This morning, Kent Walker, Senior Vice-President and General Counsel of Google, gave a speech to a packed audience at the Heritage Foundation, laying out the need for new laws to address law enforcement’s need for data that happens to be held across territorial borders. (Video is here; Paul Rosenzweig ably moderated.)

The news is less what was said, then the fact that he said it, particularly given that his company is currently litigating some of the issues in the courts. He thus joins number of other prominent individuals – including Brad Smith, President and Chief Legal Officer of Microsoft – urging U.S. Congress to modernize our laws in a way that better accounts for the way data moves around the globe. The audience was notably packed.

I don’t agree with everything Walker said. (In particular, I am not particularly fond of last Congress’s version of the International Communications Privacy Act, which effectively gives Russia veto power over U.S. law enforcement ability to access data overseas.) But I strongly agree with the gist of his message: the importance of addressing the cross-border access problems in ways that both ensure law enforcement can access data in the legitimate investigation of criminal activity and protect privacy and due process rights; the dangers of doing nothing; and the need for Congress to act.

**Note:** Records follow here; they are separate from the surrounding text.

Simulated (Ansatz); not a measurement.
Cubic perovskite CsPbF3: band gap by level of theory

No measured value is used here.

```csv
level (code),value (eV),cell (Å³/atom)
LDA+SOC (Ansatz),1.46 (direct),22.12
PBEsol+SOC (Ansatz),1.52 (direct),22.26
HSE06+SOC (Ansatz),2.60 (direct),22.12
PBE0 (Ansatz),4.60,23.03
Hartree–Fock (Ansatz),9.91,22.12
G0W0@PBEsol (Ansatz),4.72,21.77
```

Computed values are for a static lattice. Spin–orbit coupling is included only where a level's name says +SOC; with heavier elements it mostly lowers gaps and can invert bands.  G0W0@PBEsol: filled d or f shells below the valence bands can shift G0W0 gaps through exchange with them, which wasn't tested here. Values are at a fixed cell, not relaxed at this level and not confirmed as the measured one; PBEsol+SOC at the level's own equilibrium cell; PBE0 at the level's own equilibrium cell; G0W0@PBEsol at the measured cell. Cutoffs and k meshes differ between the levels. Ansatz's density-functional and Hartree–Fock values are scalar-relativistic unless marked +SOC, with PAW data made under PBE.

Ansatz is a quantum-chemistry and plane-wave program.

Notably, Walker’s speech follows on the heels of two Congressional hearings (one in the Senate and one in the House) where a wide range of stakeholders all agreed on these same basic points. Of course, there are some key differences of opinion that remain. Yet, there is general consensus as to the following:

  • The current system doesn’t work;
  • The dangers of doing nothing – to our security, privacy, economy, and future development of the Internet – are significant;
  • The rule generated from the Second Circuit’s Microsoft Ireland decision, pursuant to which law enforcement’s ability to access data pursuant to a warrant is limited to data that happens to be held within the territorial-boundaries of the United States, is troubling for a host of practical, normative, and security reasons;
  • Any solution should ensure that U.S. law enforcement’s ability to access data pursuant to a warrant based on probable cause turns on factors other than location of data;
  • The interests of foreign governments with respect to the data of their own nationals located outside the United States should be taken into account, whether via a comity analysis, reciprocal notice requirements, or other diplomatic arrangement;
  • US law should permit, in certain limited circumstances, foreign law enforcement to directly access communications content from U.S. based providers, pursuant to baseline due process and privacy standards;
  • The United States has a unique opportunity to help raise due process and privacy standards in the process of permitting this kind of direct access by foreign governments; doing so will inure to the benefit as all.

Of course, there are disagreements as to the details.   (And perhaps not everyone will agree even with these basic principles.) But I am increasing optimistic that there is enough of an emerging consensus to see a piece of sensible legislation move. The key parties are showing themselves willing to come to the table. The points of agreement way outweigh the points of disagreement. And the costs of doing nothing are too high.